The IFComp has been a central fixture of the interactive fiction community since 1995, and before that, there was the AGT (Adventure Game Toolkit) contest that ran from 1989 to 1993, and even before that, a single contest in 1986 was dedicated to the predecessor of AGT, GAGS. You could consequently argue contests have been an essential fixture of the text adventure form since 1986. (Jimmy Maher has written more extensively about the contests here and here.)
However, there was a major contest which started even earlier! In 1983, 1985, 1987, and 1988, the company Falsoft, publisher of Rainbow Computer magazine (dedicated to the Tandy CoCo), had an adventure game contest culminating in the winners getting published in a book.

These were genuine contests with judging and a winner and a runner-up and so forth, but since the first contest showed up in 1983 I am going to wait on most of the details until then. Here’s an excerpt from Lawrence C. Falk (editor of the first book) just to give a sense of what was going on:
The idea for The Rainbow Book Of Adventures began before there was even a Rainbow. Thanks to Scott Adams, Byte magazine and those wonderful people who brought you the original Adventure on the big mainframes.
“Wouldn’t it be nice,” dreamed I one day, “if there could be a whole book of Adventures just for the Color Computer?”
I had just finished reading Byte’s Adventure issue of December, 1981, and seen one of Scott Adams’ famous Adventures on an Apple computer at my not-too-friendly local computer store. Just the day before I had discovered how to get by the snake in the Colossal Cave. But I wanted to play an Adventure on my CoCo.
None to be had. So I wrote one. Just to see whether I could do it. Name: Vampire! Play time: Around 30 minutes. But I did learn how to move things around, including myself.
(I know, you want to know what happened to Vampire! So do I. I let a friend market it for me and it sold, I think, about three copies. Besides, working on the thing late at night was scary, anyway.)
…
Well, yes, it would be nice if we could have a book of all Color Computer Adventures. But there weren’t many out there, so we began publishing a magazine called the Rainbow instead. (This isn’t exactly how it happened, but it is close enough.)
As the Rainbow grew, we started to get some Adventure submissions, and, pretty soon, started an Adventure contest. We decided that each winning entry would be published in a book. And here it is.
There’s some 1982 business to check in on, as a pair of articles showed up by Jorge Mir about how to write adventures for the Tandy CoCo.

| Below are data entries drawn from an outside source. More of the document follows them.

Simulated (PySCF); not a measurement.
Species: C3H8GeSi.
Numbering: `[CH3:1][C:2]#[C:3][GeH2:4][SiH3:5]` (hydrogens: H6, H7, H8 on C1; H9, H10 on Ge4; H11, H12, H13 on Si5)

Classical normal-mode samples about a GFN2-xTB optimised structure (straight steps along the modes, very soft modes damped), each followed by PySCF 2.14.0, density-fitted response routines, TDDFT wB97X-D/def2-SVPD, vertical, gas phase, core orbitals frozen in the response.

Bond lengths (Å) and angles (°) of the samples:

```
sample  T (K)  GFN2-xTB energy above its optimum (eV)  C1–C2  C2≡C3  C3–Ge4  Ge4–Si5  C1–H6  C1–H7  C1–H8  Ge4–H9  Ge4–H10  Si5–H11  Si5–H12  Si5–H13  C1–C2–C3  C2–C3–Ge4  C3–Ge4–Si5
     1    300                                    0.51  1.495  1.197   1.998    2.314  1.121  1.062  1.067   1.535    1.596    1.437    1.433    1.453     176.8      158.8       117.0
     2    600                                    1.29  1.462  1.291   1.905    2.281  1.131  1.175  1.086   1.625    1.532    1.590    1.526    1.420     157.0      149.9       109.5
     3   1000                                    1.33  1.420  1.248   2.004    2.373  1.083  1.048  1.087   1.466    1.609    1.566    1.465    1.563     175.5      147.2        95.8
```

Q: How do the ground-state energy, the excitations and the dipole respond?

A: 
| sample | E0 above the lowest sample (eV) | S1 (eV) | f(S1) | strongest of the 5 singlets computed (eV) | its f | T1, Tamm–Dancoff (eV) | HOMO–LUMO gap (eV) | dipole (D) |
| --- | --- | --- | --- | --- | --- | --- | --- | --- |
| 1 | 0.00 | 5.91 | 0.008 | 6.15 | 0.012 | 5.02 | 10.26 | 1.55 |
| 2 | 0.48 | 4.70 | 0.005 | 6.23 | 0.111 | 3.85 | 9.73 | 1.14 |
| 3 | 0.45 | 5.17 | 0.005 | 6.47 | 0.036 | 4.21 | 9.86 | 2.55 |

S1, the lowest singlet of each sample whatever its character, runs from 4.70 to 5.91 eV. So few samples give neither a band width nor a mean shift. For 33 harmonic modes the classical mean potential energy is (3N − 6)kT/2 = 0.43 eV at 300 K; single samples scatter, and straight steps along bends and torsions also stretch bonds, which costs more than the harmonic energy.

July 1982 had “Rainbow Adventure”, essentially a sample game, and he expanded on the technical details for his August 1982 template he called ADVMAKER.

Aside: Mir mentions whipping together a short game using the template for gatherings.
The sample game, Rainbow Adventure, is not terribly impressive, but keep in mind the context here is like the Ken Rose articles, where the point is to explain how adventures work.
What I am going to talk about this month is writing an adventure. And, next month, we will be giving you an outline of an adventure generator that will help you write your own adventures. It is a sort of help for those who will be entering the RAINBOW Adventure Contest.
This was the era where the programming was the big roadblock; design could wait.
The player starts on a “Kentucky Street” (Rainbow was out of Prospect, Kentucky) with no real direction what to do. This is one of the sorts of games where you find out the final objective when you get there.
I incidentally had trouble finding a CoCo version so I played Jim Gerrie’s MC-10 port.
There is a very slight amount of maze-iness around the start, with two “winding road” rooms and the player starting with no inventory so not having a way to distinguish between the two (or even knowing there’s exactly two). I nabbed a “shiny object” from a dead end (turns out to be a key) and a sign at a pawn shop explaining you can sell jewelry there, and used those two items in order to confirm the map below.

The shiny object, as already mentioned, is a key, not jewelry, so you can’t sell it. Finding what you can sell is the most curious part of the game, and is interesting in a theoretical-ludic sense. Near the Pawn Shop is a Clothing Center with a mirror. The mirror informs you that you have a watch.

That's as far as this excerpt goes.